The following article was written by Aaron Shepard who is currently taking creative writing at the University of Victoria. The article is intended for commercial publication in an environmentalist periodical, but Aaron kindly allowed me to use it on my website. It deals with his reminiscences of his work on Skattebo Reach Trail.

The Contemplative Walker:
imagining and designing the Skattebo Reach Trail.


"To my mind, a well designed trail has to meet several criteria. It has to offer scenic views as it courses through a natural landscape. This landscape should not be monotonous, but rather it should display variations in terrain and a diversity of ecosystems....The history factor was always at the back of my mind. I was not interested in building simple pathways from one point to another; there had to be a deeper significance attached." - Walter Volovsek, 2005

I get homesick sometimes. Not so much for the town of Nelson, where I lived for nine years, but the places where I worked, especially the forests near Castlegar, where me and two friends built hiking trails during the late nineties. I miss crossing the Kootenay River early in the morning in our red canoe piled with tools. I miss the feeling of accomplishment at the end of each day as we'd walk back along our trail. I even miss the back-breaking labour - although maybe I just wish I was still that physically fit.

In July of 2005, Walter Volovsek, my old boss from the hiking trail days, created a website called Trails in Time. It's filled with descriptions, photos and the history of the many trails he's developed, including one that I helped build - the Skattebo Reach Trail.

I keep returning to the photos. There's the talus slope above the Brilliant Dam where we spent three days making a passable route by stacking and hammering rocks - a smell like gunpowder in the air - until they lay flat.

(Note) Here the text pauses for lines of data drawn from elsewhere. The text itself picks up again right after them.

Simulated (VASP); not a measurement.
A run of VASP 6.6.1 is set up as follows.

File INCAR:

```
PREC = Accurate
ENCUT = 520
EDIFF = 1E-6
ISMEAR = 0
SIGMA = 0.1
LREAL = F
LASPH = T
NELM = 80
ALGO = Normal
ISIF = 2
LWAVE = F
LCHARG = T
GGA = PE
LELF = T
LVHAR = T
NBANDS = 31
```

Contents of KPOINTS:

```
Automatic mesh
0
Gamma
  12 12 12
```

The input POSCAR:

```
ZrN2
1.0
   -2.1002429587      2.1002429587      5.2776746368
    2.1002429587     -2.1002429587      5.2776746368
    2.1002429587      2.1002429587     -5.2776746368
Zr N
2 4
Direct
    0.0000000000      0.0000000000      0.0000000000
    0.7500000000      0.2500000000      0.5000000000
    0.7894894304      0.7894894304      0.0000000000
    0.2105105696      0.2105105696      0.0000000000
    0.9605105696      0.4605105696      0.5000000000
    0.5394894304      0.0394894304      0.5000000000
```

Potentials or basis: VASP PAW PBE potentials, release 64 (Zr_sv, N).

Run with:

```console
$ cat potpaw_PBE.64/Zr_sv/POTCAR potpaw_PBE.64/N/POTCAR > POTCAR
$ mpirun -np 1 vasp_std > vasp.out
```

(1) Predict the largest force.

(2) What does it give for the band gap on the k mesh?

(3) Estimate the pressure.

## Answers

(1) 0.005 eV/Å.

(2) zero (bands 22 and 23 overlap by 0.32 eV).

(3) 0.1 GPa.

There's the viewpoint that overlooks the Kootenay River before it meets the Brilliant Dam. I remember seeing blue-tailed skinks and garter snakes while I rested under some cottonwoods. Now, a bench sits there, in that same patch of shade. The trail has changed a lot: it's been more than eight years since Walter blazed the trail, eight years since I first swung my pulaski into the soil above Skattebo Reach.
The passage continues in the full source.